A second eruption hit on Saturday at 5:26 p.m. local time, RNZ reported.

Satellite imagery shows a massive ash cloud and shockwaves spreading from the eruption. Waves from the eruption crossed the shoreline of Tonga’s capital, Nuku’alofa, flowing onto coastal roads and flooding properties, according to RNZ.

Australia’s Bureau of Meteorology said it recorded a tsunami wave of 1.2 meters (about 4 feet) near Nuku’alofa at 5:30 p.m. local time on Saturday.

The volcano is located about 30 kilometers (18.6 miles) southeast of Tonga’s Fonuafo’ou island, according to RNZ.

In addition to the tsunami warning, Tonga’s Meteorological Services have issued advisories for heavy rain, flash flooding and strong winds in lands and coastal waters.

The nearby island of Fiji has also issued a public advisory asking people living in low lying coastal areas to “move to safety in anticipation of the strong currents and dangerous waves.”

A tsunami advisory remains in place for all coastal waters of Samoa, according to the Samoa Meteorological Service. No evacuation is required, but members of the public are advised to stay away from beach areas, the agency said.

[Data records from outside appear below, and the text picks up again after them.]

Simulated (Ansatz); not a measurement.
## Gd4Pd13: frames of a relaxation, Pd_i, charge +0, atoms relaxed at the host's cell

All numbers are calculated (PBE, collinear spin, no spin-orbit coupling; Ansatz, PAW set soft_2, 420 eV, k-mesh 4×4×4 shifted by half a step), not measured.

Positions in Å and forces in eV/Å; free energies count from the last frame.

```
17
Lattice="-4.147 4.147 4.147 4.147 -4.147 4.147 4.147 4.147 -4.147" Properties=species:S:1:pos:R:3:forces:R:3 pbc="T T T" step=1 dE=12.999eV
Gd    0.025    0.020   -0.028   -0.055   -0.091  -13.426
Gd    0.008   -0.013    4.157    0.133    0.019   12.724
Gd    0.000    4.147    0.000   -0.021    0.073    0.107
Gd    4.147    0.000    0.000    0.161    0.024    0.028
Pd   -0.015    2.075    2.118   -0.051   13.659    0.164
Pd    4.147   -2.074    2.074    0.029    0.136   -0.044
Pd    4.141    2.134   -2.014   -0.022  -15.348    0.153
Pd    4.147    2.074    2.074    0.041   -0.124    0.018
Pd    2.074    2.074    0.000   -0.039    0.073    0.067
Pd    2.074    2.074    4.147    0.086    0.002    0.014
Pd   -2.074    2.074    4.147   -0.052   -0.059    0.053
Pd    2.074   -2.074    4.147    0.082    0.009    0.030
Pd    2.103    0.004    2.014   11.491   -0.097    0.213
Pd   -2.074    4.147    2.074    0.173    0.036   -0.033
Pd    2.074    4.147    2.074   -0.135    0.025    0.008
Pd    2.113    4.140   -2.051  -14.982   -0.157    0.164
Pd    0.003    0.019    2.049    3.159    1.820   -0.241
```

A tsunami advisory has also been issued for coastal areas on the north and east coast of New Zealand’s North Island and the Chatham Islands, where “strong and unusual currents and unpredictable surges at the shore” are expected, according to New Zealand’s National Emergency Management Agency.

New Zealand’s official weather service said its weather stations across the country had observed “a pressure surge” on Saturday evening from the eruption.

An earlier tsunami warning issued for American Samoa has since been canceled, according to the NWS Pacific Tsunami Warning Center.

There is no tsunami threat to Guam and the Commonwealth of the Northern Mariana Islands from a “distant eruption,” according to the Pacific Tsunami Warning Center.

The volcano had been active from December 20, but was declared dormant on January 11, according to RNZ.